Bundled or Unbundled?

By John Iekel • May 15, 2017 • 0 Comments
FRA PlanTools CEO and Managing Director David Witz recently surveyed third party administrator (TPA) clients as well as professionals who once were part of TPAs regarding why one may want to work with a TPA. Some mentioned bundled providers, and discussed the plusses and minuses they entail.

What’s the attraction? Savings, say some; financial, for those who argue that the overall cost of bundling is less; time, for others; offerings, say still others. “Many of the claims of TPAs could be equally claimed by bundled providers,” said Witz.

And there are bundled provider customers who argue that with their providers, they enjoy the same level of service they would receive from a TPA. “There are many claims that in my opinion are not unique to the local TPA and can be equally claimed by the bundled solution,” said Witz.

Another TPA client said TPAs are preferable because they offer a transparent, “easily discernible” fee structure. A bundled provider client countered, “This assumes the bundled provider hides their fees. This may be more prominent in the past but not so much anymore.”

Bundled providers do have their critics, such as the respondents who remarked:

  • “Local TPA staff typically have broader experience doing more functions, whereas a bundled solution often breaks down the administrative responsibilities into segments like an assembly line”;

  • “Bundled provider is not knowledgeable of market-specific issues”; and

  • “Most bundled arrangements will not provide strategic plan design concepts and do not like advanced allocation strategies. They want plans that are more ‘vanilla’ in nature due to lack of capabilities to service those plans and being volume oriented.”

Others cite accuracy. “Bundled arrangements take the information provided by the plan sponsor and conduct little to no verification in regard to the accuracy of the information,” said one respondent. “Rarely is any final review conducted to verify accuracy of testing.”

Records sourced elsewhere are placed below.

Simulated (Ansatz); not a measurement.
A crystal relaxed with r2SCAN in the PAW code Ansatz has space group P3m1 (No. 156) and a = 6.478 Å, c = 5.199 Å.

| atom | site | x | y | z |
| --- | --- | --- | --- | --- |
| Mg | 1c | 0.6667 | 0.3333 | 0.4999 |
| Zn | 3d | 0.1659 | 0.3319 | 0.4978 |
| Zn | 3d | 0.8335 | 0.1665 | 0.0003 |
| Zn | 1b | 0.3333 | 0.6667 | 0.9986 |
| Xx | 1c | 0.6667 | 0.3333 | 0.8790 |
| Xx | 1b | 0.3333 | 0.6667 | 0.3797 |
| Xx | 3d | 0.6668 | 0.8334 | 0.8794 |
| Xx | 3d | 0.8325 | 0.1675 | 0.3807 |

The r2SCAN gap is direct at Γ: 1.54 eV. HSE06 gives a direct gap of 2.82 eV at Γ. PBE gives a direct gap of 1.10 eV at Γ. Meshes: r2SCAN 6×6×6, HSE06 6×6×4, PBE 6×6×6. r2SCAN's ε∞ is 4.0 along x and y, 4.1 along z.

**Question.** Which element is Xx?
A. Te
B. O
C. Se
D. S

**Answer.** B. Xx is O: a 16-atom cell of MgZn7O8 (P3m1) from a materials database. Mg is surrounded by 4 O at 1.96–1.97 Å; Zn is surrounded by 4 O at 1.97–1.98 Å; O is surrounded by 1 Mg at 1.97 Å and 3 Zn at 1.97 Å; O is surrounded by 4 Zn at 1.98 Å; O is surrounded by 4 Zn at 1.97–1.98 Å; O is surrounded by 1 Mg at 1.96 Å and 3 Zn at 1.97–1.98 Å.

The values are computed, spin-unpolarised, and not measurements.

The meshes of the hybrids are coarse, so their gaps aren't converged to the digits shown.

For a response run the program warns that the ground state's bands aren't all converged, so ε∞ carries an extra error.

Lawrence C. Starr, President of Qualified Plan Consultants, Inc. — whose firm designs, sets up and administers small business retirement plans but is not a TPA — bore out the comments respondents made. “We are definitely not fans of ‘bundled services,’” said Starr. “We firmly believe the financial products should be separated from the accounting, legal and consulting side of the business.

“In our experience, bundled providers are mostly interested in the investments and the ‘stuff’ we do is often of secondary interest,” said Starr, who added that his firm finds that clients that use bundled services often experience a lack of continuity, with the people with whom they work changing regularly.

GF Pension Corporation President Gerald Foran struck a similar tone: “An independent TPA is more accountable to the client than the bundled provider. The TPA’s reputation is on the line, and thus technical issues and service issues are usually fast tracked to the owner or owners. For example, clients generally don’t know how to accelerate an issue to the key people at a bundled provider, but, there is no such hesitation when the owner’s name is on the work.”


Pete Swisher, Pentegra’s Senior Vice President of National Sales, deftly straddles the line. Says Swisher, “I have a different perspective on the whole bundled/unbundled question: instead of focusing on which is better, I’m interested in service models that eliminate disadvantages — think of it as ‘quasi-bundled.’”

“For example,” he continued, “a significant disadvantage of an unbundled arrangement is that participants usually must contact the TPA to take loans or distributions. This takes longer and is a more manual process that might involve the participant first calling the recordkeeper, then being steered to the TPA, then having to complete paper forms, which must then be approved by the employer and routed back to the recordkeeper. Yet modern, bundled recordkeepers can accept such transactions and execute them virtually overnight, via automation. A better service model for participants is therefore to get the TPA out of the middle of the loan or distribution transaction. This means less revenue for the TPA since over 10% of a typical TPA’s revenues come from ancillaries like loan fees, but the ‘quasi-bundled’ service arrangement makes life better for participants and combines the best of both bundled and unbundled services.”